Artificial intelligence has been presented as a tool to assist us. However, cases like that of Adobe suggest that it is being designed to replace us and collect more data in an era where information is powerful. This situation directly affects those starting out in careers like design, music, communication, and technology. We enthusiastically engage by paying subscriptions, uploading our works to platforms, and accepting rules that disguise themselves as 'terms of service,' which implies a massive waiver of our creative rights.

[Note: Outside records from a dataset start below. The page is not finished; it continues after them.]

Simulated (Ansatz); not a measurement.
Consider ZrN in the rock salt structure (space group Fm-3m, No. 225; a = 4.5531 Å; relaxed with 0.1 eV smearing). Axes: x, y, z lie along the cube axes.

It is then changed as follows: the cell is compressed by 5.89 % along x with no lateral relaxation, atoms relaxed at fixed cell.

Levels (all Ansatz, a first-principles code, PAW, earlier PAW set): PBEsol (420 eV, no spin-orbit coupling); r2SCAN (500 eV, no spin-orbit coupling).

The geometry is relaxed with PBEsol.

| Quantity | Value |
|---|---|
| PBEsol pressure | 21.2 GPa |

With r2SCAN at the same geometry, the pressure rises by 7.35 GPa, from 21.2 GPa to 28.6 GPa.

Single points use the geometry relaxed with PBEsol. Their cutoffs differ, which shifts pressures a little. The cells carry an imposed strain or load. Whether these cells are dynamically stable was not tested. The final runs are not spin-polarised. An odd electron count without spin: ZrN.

The most recent and alarming case is that of Adobe. What will happen to the symbolic, cultural, and economic value of human creativity? Meanwhile, the owners of these platforms accumulate wealth and power without adequately compensating for the training that our works are providing to their systems, without transparently sharing their algorithms, and without offering real alternatives. What is the consequence? We are inadvertently participating in an experiment that could take away our jobs, our creativity, and our place in the economy.
Millions of human creations, such as images, videos, designs, and texts, some of them legally protected, are potentially exposed to systems that can learn from them and replicate them. To be able to work, we must accept these terms, which in the future could leave us excluded from the labor market. The future in graphic design also seems to be heading in this direction, where platforms like Canva automate functions with artificial intelligence.
Creatives, such as designers, writers, programmers, musicians, filmmakers, and architects, are training their potential replacements by being an active part of a process that leads to their own marginalization. This is a repeating pattern: a platform dominates a sector, turns its products into subscriptions, accumulates millions of human works, adjusts its terms of use, trains models, and launches 'smart' versions that do without the original creator.
This problem is not only technical but also ethical, economic, and social. We are becoming 'inputs' instead of mere users. If we continue to accept without questioning, sign without reading, and use without demanding, we will be celebrating our own replacement. It is essential to demand fair conditions, protect our data and creations, and participate in the public dialogue about whether artificial intelligence will be an ally or our enemy in the future. In the case of Adobe, the company reserves the right to analyze and potentially use any open file with its tools to feed its AI.
Creatives unknowingly contribute to the knowledge that will later be used to do without them. Where is the line drawn between helping progress and falling into the loss of our creative and labor rights? The case of illustrators contracted by Adobe, who need to accept conditions that could violate agreements with their clients when trying to open their own files, exemplifies this issue. The question is not to reject technological advancement but to ensure fair conditions and protect our rights in an increasingly digitized world.